I'm so clever. And funny.
Here's what happened:
Monday, I get great idea all planned out in my head and hash it out with Hazmat and Crayon (we have *GOT* to find her a new name) who receive the following jobs:
Crayon - troll the web and find perky sound bites.
Hazmat - hack into the computer system and insert said sound bites.
Soundbites compiled and last night at some point after my Vicodin had kicked in and I was asleep, Hazmat completed the hacking.
This morning, the three of us and Mackenzie (to be sworn in eventually and then henceforth known as Smack) were riding down the elevator on our way out to do some boarding. Bec and I have our cameras and our walking implements (she's got an actual old-lady type walker) and Madi and Mackenzie have their boards.
Ground floor lights up, doors slide open and then a very chipper voice says "Thank you for choosing this door. Have a nice day!" We can't help it. We crack up. In the lobby. In front of a ton of people on their way to start their days.

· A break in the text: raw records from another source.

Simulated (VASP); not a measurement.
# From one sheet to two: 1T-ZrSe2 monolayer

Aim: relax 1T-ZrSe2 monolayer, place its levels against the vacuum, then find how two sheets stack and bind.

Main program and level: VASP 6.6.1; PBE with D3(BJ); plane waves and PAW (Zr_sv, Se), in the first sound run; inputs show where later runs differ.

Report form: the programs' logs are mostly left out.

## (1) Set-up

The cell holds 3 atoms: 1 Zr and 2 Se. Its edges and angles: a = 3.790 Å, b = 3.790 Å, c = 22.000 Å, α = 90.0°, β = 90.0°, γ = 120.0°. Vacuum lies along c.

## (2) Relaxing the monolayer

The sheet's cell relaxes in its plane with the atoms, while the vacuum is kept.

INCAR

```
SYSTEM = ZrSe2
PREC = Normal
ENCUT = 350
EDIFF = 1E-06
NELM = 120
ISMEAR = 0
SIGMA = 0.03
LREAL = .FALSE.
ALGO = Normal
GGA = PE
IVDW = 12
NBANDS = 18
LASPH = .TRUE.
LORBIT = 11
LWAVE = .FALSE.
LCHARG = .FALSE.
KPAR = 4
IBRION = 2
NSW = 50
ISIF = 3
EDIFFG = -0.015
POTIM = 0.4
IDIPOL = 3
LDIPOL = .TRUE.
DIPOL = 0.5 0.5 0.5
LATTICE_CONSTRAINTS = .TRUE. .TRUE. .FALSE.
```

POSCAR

We're laughing so hard that we just hobble over to the benches against the windows and sit. One of the security guards - Al - comes over and tells us that sometime around 5 this morning the doors stopped announcing the floor number and started complimenting shoes, wishing travelers to have a nice day, and a few others he hasn't quite understood.
"Do people like it or are they annoyed?" I had to ask.
"Oh, they seem to like it. They chuckle. One lady looked like the cat that caught the bird after her elevator told her she was having a particularly good hair day." Then one of his phones rang and he left us to observe.
And observe we did. We completely forgot about the skateboards and Bec and I started shooting people's reactions as they left their elevators. Mostly amused, a few confused, and one guy passed us muttering something about his hair looking exactly the same as it had every other day.
By lunchtime we were starving so we got back in the lifts and rode up to my apartment. Once we were sure mom wasn't home, we filled Mackenzie in on what we'd done.
"That's hilarious. Brilliant. You've spiced up the morning a little and no one got shot." Pointed look at me for that one. As though it were my fault what happened before. I leveled a glare at her and she backed off. Even Madi felt the tension in that one. "The only drawback I can see is the irritation for the people who have to listen all day. It'll get repetitive, won't it?"
"I found over 5,000 applicable sound bites in the public domain. They're all in there. And Madi's randomizer will actually earmark each one and not repeat the same bite until every bite has been used. There are some similar ones - the hair compliment, for example, but they have different wording and voices."
"And if they decide they don't like it?" Mackenzie asks the questions we asked when we laid out the plan, so we were at the ready with the answers.
"A simple system reset - the same one they do after a power outtage, and the program is erased completely. No traces. I even masked my IP and then bounced it all over so if they want to track me down it'll take a while."
"Given the nature of the prank, it's doubtful they'll even care. No one is complaining, so chances are it'll be left for a while and then erased." I was going for a completely innocuous yet amusing for everyone prank. I think I succeeded for our first time out. Well, second, technically. But first officially.
So we had lunch and filled Mackenzie in on the Society Tuesday. She's officially a "tap" (stole that term from Yale) and will remain a tap until we come up with two more taps and an initiation ceremony. And now we're having a Wii tournament. And It's my turn to box Mackenzie. Oh yeah. This'll be fun. Chick is going down.